With the lockdown continuing, we continue our look at films with a political edge which can be streamed online and/or watched on blu-ray/dvd. Some are famous, others not. Some are obviously political in content and style, others require a bit of digging. All are top-notch films which I would certainly recommend watching during the lockdown… and beyond. So let’s get started.
See part one of our list here.
Reds (1981 Paramount)
Even now it seems quite extraordinary that Hollywood should have funded a big-budget three-hour plus film, starring (and directed by) Warren Beatty, Diane Keaton, Jack Nicholson alongside a host of familiar supporting names, about John Reed (author of 10 days that shook the world) and the Russian Revolution (watch trailer here.) Even more amazingly, the film picked up 12 Academy Award nominations, winning three including best director for Beatty.

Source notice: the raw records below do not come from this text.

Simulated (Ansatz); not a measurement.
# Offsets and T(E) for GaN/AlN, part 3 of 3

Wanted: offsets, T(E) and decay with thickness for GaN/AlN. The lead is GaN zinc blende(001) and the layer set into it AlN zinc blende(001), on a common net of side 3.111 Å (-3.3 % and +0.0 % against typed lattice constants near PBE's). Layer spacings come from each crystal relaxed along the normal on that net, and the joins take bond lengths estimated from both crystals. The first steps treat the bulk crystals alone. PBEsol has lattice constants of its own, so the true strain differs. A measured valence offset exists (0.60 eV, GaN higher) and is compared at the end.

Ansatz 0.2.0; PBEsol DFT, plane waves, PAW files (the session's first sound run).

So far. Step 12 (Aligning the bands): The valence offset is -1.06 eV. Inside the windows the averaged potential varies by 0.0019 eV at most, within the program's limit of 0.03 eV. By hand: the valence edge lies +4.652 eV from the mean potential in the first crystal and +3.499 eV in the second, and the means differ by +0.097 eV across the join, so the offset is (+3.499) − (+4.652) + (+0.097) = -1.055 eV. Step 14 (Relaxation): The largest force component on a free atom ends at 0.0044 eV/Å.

The film was pushed by Paramount as being an epic love story between the Beatty and Keaton (playing Loiuse Bryant) characters but is actually a decent portrayal of Reed’s life and his time in Russia during the dramatic events of 1917. This might explain why the film has kind of been forgotten about. For that reason it is well worth hunting down. Look out for a splendid performance from Maureen Stapleton as Emma Goldman which rightly earned her an Oscar.
Three Days Of The Condor (1975 – Eureka!)
In the introductory booklet to the 2016 UK bluray release of this film, it is noted that back in 2000 Stephen Hunter from the Washington Post had chosen Three Days Of The Condor as the film which for him most summed up the 1970s in America (Watch trailer here). Released post-Watergate and with the press full of reports about what the CIA had really been up to in Chile and elsewhere, this film feeds off the fears of many as to what the establishment – state and big business – was really up to.
The story is simple enough: a minor CIA operative in a seemingly unimportant office where they just read and analyse reports and documents pops out to get some food only to find on his return that everybody there has been shot dead. Robert Redford’s character (codename Condor) is the only survivor. As he reports in what has happened it soon becomes apparent that he cannot trust anyone, least of all his employers.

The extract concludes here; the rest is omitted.